Basque Country wants European…

Basque Country wants European directive on reuse of software


The European Union should start working on a directive on openness and reuse of software applications, says Serafín Olcoz Yanguas, the outgoing chief information officer of Basque Country. Governments that switch to free and open source software contribute to the economy and improve productivity, he argues. "It is a more efficient business model than that of the proprietary software industry."

Governments using open source create future benefits (CApital EXpenditures), as part of their OPerational EXpenditure, argues Olcoz. "It creates a virtuous loop between the public and private sector, with a recurring public contribution."

Olcoz launched his proposal during the Libre Software World Conference, which took place in Santiago de Compostela on 18 and 19 October. The CIO says that the EU directive should be based on the decree proposed by the Basque government in July and approved as a policy in September. That law says that all software developed for the government publicly must be made available as open source.
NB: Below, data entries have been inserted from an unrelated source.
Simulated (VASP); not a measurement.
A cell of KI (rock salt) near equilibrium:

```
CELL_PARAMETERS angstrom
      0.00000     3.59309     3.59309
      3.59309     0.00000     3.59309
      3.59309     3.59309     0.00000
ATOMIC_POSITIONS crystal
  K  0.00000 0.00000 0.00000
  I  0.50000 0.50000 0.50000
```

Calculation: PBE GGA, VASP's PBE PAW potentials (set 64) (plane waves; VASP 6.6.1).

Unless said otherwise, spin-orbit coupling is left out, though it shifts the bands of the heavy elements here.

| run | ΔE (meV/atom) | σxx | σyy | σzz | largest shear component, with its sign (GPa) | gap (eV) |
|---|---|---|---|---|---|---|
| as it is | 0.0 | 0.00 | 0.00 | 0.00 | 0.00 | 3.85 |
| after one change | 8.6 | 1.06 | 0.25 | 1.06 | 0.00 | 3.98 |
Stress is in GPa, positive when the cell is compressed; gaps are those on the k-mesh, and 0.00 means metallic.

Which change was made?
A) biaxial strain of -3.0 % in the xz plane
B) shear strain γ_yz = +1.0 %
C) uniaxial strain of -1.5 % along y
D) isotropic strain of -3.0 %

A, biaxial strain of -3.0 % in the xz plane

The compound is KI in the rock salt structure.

According to Olcoz, the Spanish national government is now working on a similar Royal Decree.

The CIO's call is supported by the Association of Free Software Companies of the Basque Country (ESLE), Cenatic, Spain's national resource centre on open source and CTIC, a semi governmental ICT research centre.

It remains to be seen if Olcoz and his coalition of supporters will be able to continue their work. Following the elections in Basque Country, it is expected that the new government will appoint political supporters in the IT department. "We hope that the new government will continue the work of Olcoz and his department", said a spokesperson of the outgoing government. "We will know in about two months from now."

David Olmos, president of ESLE says he is contacting all political parties, to make them understand that a switch to free and open source has nothing to do with party ideologies. The coalition meanwhile continues to work with the Spanish national government. "If we can get a Royal Decree, it would involve all of Spain's autonomous regions."